“Easy money is often the most difficult path to true prosperity” Socrates

This week, a Rio de Janeiro-based lawyer was fatally shot in front of his office. Police are investigating whether the motive for his assassination is linked to his role in dismantling a cryptocurrency pyramid scheme. This barbaric crime prompts reflection on how pyramid schemes persistently resurface in new guises, now augmented by the sophisticated capabilities of technology, the internet, and its applications. It is a fascinating phenomenon, exploiting inherent human vulnerabilities.

Cases such as Boi Gordo (Brazil 1990), MMM (Russia, 1990), Banco Santos (Brazil 2004), Avestruz Master (Brazil 2005), Bernard Madoff (2008), Telexfree (Brazil 2013), Atlas Quantum (Brazil 2018), PlusToken (China, 2019), and the most egregious among them, Albania in 1997, which led to the overthrow of the government and thousands of fatalities, continue to emerge globally. Cryptocurrencies are now being leveraged for this purpose.

How is it possible for a system, whose mathematical limitations are readily demonstrable and whose practical failures are widely known, to persist in the era of instant communication?

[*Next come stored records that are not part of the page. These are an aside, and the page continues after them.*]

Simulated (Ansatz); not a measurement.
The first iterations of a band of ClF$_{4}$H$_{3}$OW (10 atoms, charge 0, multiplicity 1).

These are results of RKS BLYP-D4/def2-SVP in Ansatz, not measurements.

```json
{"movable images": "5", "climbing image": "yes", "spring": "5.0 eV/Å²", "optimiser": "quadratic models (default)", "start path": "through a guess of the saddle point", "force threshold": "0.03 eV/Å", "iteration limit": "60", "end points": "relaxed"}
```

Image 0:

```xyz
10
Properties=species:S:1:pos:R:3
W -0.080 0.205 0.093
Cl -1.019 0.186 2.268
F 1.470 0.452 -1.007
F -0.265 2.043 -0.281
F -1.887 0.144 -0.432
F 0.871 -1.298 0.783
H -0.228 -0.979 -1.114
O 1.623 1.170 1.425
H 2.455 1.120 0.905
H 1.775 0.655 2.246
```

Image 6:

Attempts to explain this phenomenon often cite the illusion of easy gains, social pressure from “friends” and family, lack of financial literacy, and the desire for rapid wealth accumulation. Psychologists and economists attribute this collective ignorance to an intrinsic human factor within capitalist society, drawing parallels with other consumption-related issues such as drug addiction, gambling, and eating disorders, where the dysfunction originates from poor socialization and insufficient information. The media is also implicated as a factor stimulating fraud, as it can inadvertently induce consumers into detrimental habits.

Without wishing to negate the aforementioned reasons, I consider the primary culprit to be the pervasive distrust in the traditional financial system and the perpetually convoluted and tedious comprehension of financial operations. Attempt to explain to an ordinary citizen what constitutes a derivative, variable income, fixed income (which is not fixed), funds, CDI, CRI, CRA, and how, despite being unaware of Lojas Americanas' existence, the money they deposited in the bank ended up in a multi-market fund that invested in this company without their knowledge, resulting in the loss of their investment. This individual, who likely had no prior knowledge of the company, was disadvantaged by the market's “geniuses”.

This sophistication of traditional financial applications sustains a myriad of professions orbiting private capital, yet they often fail to articulate in common language how funds are being deployed and how investors can benefit from these investments.

In this knowledge vacuum, investors often fall prey to fraudsters, typically charismatic and articulate, who exploit individual and collective self-deception mechanisms to blind their victims to the inconsistencies of miraculous investment schemes.

It works because pyramid schemes cyclically resurface like Egyptian plagues, devouring all external investments.

Market regulatory bodies endeavor to impede the formation of new pyramid schemes, but practical results remain inconsistent.

The solution involves banks attracting investors to simpler, easily comprehensible operations and re-establishing personal contact with their clients. When funds are securely invested in reputable financial institutions, it eliminates opportunities for fraudsters, compelling these pyramid scheme architects to finally seek legitimate employment.

Each day, the world becomes more technologically advanced, and genuine human relationships grow more distant, rendering us more solitary and emotionally disconnected, despite the apparent digital connectivity. This autonomous force of technology shapes society and increasingly alienates us from one another.

Thus, in an era where bank branch managers are relics of the past and client interaction occurs solely through electronic means, fertile ground is sown for these "pharaohs" to operate pyramid schemes. These purveyors of illusion maintain a physical presence, engaging in extensive personal conversations with their victims until funds are invested. Pyramid schemes do not utilize telemarketing, electronic messages, or toll-free numbers. Greater human interaction in the financial market would help deter fraudsters.